Student Josh Mayer was so annoyed when his school told him he could no longer wear his Tesco trousers to lessons that he returned the next day wearing a skirt.
The Year 10 pupil claims he was taken out of class at Swavesey Village College following the rule change. The school is located in the village of Swavesey in south Cambridgeshire, United Kingdom.
It was decided that boys must now instead purchase the more expensive David Luke ones that can only be bought from the school’s official uniform suppliers.
He wore a skirt the next day after claiming he was being taken away from his classmates – a protest backed by his parents, report the Cambridge News .
Fed up mum Lizz says that this is the third uniform change the school has made in three years.
She now feels her son is being unfairly made an example of by the school, removed from his friends and “isolated.”
She claims: “Before the summer holidays, the school announced they were changing the uniform, meaning all the parents had to throw out the old trousers and buy new ones from a specified brand.
“I bought Josh the new ones, which he wore on the first day of term but they were so uncomfortable so he wore the ones he had last year on the second day.
“They put him into isolation, sending him to the Achievements Support Centre. It’s mostly for children with special needs, there was no one there his age.
“For the last four to five weeks he’s just been given presentations to go through.
“There’s no experts there he can ask questions to and sometimes he doesn’t always have the materials he needs.
“He’s sitting his Ethics GCSE this year, he’s been at school for five weeks so far and he’s still not had a lesson for that yet.
“He even not allowed to go at breaktimes and lunch with the other students. He has to go eat in the canteen on his own. All because he’s got the wrong trousers.
“Sadly the school seems to think his trousers are more important than his education.”
She added: “I actually started a petition when it started, and over 400 parents signed it but the school have not taken any notice of that.
“He’s had lots of support from others. I’ve also made a formal complaint which is still being considered by the board of governors.”

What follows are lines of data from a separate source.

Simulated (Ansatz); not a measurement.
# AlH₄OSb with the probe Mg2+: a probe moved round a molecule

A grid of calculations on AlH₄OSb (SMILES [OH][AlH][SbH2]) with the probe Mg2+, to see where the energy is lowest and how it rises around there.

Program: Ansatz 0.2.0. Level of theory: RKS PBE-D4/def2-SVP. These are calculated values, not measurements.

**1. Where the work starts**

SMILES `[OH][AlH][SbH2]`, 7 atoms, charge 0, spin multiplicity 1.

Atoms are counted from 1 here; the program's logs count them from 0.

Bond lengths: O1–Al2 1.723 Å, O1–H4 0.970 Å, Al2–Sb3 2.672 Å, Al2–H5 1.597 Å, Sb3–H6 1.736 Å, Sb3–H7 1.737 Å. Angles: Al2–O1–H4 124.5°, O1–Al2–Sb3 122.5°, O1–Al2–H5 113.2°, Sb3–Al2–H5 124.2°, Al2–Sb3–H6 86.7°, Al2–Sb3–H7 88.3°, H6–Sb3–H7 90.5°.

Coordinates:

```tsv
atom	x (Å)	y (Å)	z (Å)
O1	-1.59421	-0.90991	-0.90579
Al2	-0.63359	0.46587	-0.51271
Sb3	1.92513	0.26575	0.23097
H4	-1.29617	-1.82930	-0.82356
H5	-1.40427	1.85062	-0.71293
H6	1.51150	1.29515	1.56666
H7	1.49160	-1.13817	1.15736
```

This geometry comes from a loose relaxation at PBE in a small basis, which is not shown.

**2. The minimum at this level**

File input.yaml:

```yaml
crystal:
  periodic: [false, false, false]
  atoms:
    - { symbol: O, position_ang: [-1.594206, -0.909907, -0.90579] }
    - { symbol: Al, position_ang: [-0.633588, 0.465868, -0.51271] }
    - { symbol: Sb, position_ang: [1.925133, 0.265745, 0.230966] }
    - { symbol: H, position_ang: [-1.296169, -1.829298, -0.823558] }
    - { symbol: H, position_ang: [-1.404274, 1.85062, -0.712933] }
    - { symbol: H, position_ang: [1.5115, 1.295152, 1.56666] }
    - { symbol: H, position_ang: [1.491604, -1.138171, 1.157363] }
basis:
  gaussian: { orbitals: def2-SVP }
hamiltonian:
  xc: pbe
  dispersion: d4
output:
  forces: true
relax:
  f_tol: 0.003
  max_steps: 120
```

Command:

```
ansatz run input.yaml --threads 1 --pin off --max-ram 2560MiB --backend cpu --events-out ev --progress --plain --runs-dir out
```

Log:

The school’s principal, Jim Stavrou, said: “Since the uniform changes were introduced, we have received much positive feedback, and many visitors, parents and staff have commented on how smart pupils look and the impression the uniform gives of the high standards at Swavesey Village College.
“We want nothing more than each student to receive the highest standard of education throughout their time at the college, but sadly a single case of defiant protest against the new policy has occurred.
“Any student who does not comply with the uniform policy continue to receive a high standard of education in the college’s achievement support department with other students, but away from their year group.
“This involves individual tutoring, small group work with tutors and other students, as well as re-joining their year groups for PE.
“We also continue to offer different solutions to allow him to re-join lessons with his year group, including providing the uniform, but these options have been refused.
“As with all policies, we will conduct a review now that the uniform has been fully implemented. This will start this term and be completed within this academic year.
“All students will continue to wear our full uniform until this has been completed.”